Food security should be a national priority according to a Fine Gael TD.
Cork North Central Deputy Colm Burke said “We need an urgent national debate on food security involving all stakeholders and the wider community.
“Any analysis of Irish food security must consider as a matter of necessity the production and distribution of basic foodstuffs. These include wheat and other grains for human and animal consumption, dairy and meat products and an extensive range of fruit and vegetables.
“In November Ireland moved up to first position in the world food security rankings, however we cannot become complacent.
“While Ireland is very good at producing dairy products and meat, we are heavily dependent on imports for all other food products. It was very recently revealed for example that Ireland is heavily dependent on seed potato imports from Scotland which are being disrupted because of Brexit. Commercial potato growing acreage has declined by around 50% during the past 30 years and Ireland now imports large quantities of potatoes for daily consumption. During the same period the number of commercial vegetable growers has fallen from over 400 to just over 100 and most vegetables are now also imported.
Deputy Burke continued: “In addition to the decline in commercial tillage farming, small scale family farm domestic food production has largely disappeared. To redress this decline there should be a national policy devoted to developing a sustainable food production and food culture. Grow Our Own Food should be a national motto and national policy. Every farm family in particular, every household with a garden, a yard, a balcony or even a window ledge is capable of growing some food. Local authorities need to provide more land suitable for allotments. There should be an incentive to farmers to lease allotments to urban dwellers. This could provide a new income stream for some farmers.”

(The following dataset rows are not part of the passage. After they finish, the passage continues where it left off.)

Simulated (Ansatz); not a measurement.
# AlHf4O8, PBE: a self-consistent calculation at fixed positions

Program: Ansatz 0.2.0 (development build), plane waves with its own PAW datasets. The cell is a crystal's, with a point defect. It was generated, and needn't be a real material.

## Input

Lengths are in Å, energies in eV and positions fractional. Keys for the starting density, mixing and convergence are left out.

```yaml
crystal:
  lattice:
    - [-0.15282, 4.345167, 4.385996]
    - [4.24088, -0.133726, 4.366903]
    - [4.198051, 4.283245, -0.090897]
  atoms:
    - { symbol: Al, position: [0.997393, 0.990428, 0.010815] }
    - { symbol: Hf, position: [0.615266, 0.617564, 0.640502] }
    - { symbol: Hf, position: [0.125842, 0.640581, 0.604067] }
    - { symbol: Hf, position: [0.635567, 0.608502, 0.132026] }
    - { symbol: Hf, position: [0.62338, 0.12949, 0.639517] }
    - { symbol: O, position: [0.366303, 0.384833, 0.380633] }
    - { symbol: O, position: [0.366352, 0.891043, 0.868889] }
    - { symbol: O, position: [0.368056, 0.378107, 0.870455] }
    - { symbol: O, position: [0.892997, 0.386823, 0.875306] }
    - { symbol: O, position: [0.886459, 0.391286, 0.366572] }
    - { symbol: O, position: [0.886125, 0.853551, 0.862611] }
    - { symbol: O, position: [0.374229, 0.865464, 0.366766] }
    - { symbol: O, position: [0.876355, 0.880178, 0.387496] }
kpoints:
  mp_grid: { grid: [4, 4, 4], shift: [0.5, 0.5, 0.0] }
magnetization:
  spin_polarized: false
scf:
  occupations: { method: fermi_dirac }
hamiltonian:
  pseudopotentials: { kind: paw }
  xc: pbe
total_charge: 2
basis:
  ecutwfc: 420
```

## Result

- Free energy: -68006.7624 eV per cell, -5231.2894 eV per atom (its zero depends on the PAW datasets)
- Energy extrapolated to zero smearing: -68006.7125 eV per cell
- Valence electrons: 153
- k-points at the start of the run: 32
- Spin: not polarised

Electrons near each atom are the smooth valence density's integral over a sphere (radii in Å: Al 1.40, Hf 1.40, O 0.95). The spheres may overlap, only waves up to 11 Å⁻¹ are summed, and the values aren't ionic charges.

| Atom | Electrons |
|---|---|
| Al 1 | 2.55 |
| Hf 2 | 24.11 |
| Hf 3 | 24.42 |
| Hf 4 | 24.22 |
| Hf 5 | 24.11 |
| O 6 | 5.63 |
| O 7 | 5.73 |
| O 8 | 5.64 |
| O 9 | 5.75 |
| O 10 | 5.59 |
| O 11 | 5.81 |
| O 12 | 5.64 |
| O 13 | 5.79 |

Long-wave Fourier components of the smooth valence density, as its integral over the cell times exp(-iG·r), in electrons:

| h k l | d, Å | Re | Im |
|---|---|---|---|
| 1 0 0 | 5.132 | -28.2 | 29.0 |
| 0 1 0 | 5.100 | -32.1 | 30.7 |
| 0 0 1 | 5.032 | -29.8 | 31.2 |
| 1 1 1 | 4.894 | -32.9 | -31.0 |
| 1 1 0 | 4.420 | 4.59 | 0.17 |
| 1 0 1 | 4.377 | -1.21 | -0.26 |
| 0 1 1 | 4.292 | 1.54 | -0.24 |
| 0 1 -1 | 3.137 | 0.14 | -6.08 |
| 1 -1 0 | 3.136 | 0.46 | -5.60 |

Deputy Burke concluded “Producing more of our food closer to home and in our own country is very much in line with a green agenda – less transport and less waste. Developing a food culture in Ireland will need to begin at a young age. Many schools have begun to grow some food; this needs to be further encouraged. Hands on learning of the basics of growing food and the cooking and preservation of food should be part of every school curriculum.”
“With political, energy and other economic uncertainties increasing and in particular the increasing risk of dangerous climate change, a major rethink of Irish food production, supply and distribution is now an urgent necessity.
“The war in Ukraine and the economic sanctions on Russia and Belarus which followed have highlighted major economic vulnerabilities, not only in the energy sector but also in terms of food supply.
“Russia and Belarus are also important players in fertiliser supply chains. And critically Ukraine and Russia are significant suppliers of wheat on international markets, accounting for 30% of wheat traded on these markets. The blockade of Ukrainian ports by the Russian navy and sanctions on Russian grain exports have contributed to a dramatic increase in grain prices all across the world; rapidly rising bread prices is the inevitable consequence. There is now a very real risk of food shortages, particularly in the Middle East and in parts of Africa dependent on grain and fertiliser from Ukraine and Russia.
“The Irish food sector is now fully integrated into international supply chains with a very high dependency on imported food. There is now an urgent need for the government, the agricultural sector and the food sector to have an in-depth analysis of Ireland’s food security and how it might be strengthened.
“A sustained effort will be required building the knowledge, skills, capacity and the will needed to make food production and food security a national priority.”